Forum Moderators: goodroi
I found the proposals for white-listing interesting: Throttle all bot type activity except bots with benefits. :)
Based upon what I've been reading I'm reduced to asking this about robots.txt:
Why bother?
If bother, how much?
The problem with bad bots is only going to get worse with time.
It is aleady a whole lot worse than most would realize.
Banning those bad bots is not enough anymore. They just turn around and scrape content off SE provided (MSN preview, Google Cache, the list goes on...) caches. Those crawls do not show up in our logs, so unless one goes looking for those copycats proactively, one would never know...
No wonder many are seriously considering adding no-archive to all their pages. Brett has been doing it for years.
Ask, Looksmart
Forgot I have Ask whitelisted too but not Looksmart.

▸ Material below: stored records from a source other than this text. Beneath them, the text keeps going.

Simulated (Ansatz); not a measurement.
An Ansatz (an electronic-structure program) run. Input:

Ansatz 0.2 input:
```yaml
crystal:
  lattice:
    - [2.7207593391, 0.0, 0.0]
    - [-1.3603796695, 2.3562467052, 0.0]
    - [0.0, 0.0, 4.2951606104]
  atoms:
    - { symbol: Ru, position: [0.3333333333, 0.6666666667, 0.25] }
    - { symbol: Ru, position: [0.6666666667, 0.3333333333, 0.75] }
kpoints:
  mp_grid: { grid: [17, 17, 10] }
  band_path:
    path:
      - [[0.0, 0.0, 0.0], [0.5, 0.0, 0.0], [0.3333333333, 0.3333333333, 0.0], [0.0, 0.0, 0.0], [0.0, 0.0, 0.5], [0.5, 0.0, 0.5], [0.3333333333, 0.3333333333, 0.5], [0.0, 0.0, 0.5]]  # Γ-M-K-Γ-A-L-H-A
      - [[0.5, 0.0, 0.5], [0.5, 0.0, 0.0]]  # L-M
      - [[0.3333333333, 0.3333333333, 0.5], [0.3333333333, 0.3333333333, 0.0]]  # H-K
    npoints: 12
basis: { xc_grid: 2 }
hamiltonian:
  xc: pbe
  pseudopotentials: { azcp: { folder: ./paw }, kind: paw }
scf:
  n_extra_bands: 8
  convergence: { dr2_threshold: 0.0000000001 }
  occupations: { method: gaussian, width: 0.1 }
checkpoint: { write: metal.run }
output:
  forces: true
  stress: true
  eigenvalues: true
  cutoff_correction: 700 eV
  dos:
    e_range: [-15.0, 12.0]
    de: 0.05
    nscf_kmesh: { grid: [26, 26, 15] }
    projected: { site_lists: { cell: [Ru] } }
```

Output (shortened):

Before I started building the whitelist I looked to see who had been sending me traffic over the last 12 months and any SE with no meaningful ROI for the crawl got dropped off the list.
It's an easy judgement call if you give up 40,000 pages a month to a SE and only get 3 visitors a month in return. Blocking that crawler is a real no-brainer in my mind compared to allowing other crawlers that may send you hundreds or thousands of visitors a day in return for the crawl.
No wonder many are seriously considering adding no-archive to all their pages
Yup, it's the only way to lock your content down as the SEs can't even stop bots hitting them appearing to be random from a series of anonymous proxy servers. That's why I'm also on a vendetta to stop all access by anonymous proxy servers I can detect as well as I've noticed crawling ping-pong'ing between several IPs that aren't even closely related and it turned out to be anonymous proxies.
Besides, leaving old cache content on SEs exposes your site in other ways that I'd prefer not getting into on this thread, that's a whole different debate.
Let me qualify the word OBEYS robots.txt as the bad bots try to get just enough information to fly under the radar undetected which is why I whitelist good bots by IPs which stops that problem in it's tracks.
Perhaps I've missed a post in this thread, but I can't see how any of this whitelisting stuff can work. Sure, it'll work against bots that use certain User-Agent strings, but what about those which use regular browser strings?
Not all bots are high impact, either, you aren't going to stop a bot with Internet Explorer's User-Agent string that makes only 100 requests in a day.
It's better not to blacklist or whitelist, but actually serve defective content to people you don't want crawling. That way they think they're getting something useful, but they're really not (and it'll take them a lot longer to try other techniques). Fail quietly.
but I can't see how any of this whitelisting stuff can work
I bounce thousands of page requests a day from whitelisting alone as all the random bot names that come along just bounce off the wall, they get nothing.
but what about those which use regular browser strings ... you aren't going to stop a bot with Internet Explorer's User-Agent string that makes only 100 requests in a day
Server side script analyzes their behavior and challenges or bans them as well, so I'm stopping them and people using AlexKs script might be as well.
[webmasterworld.com...]
It takes multiple techniques to squish the nonsense, but it can be squished for the most part.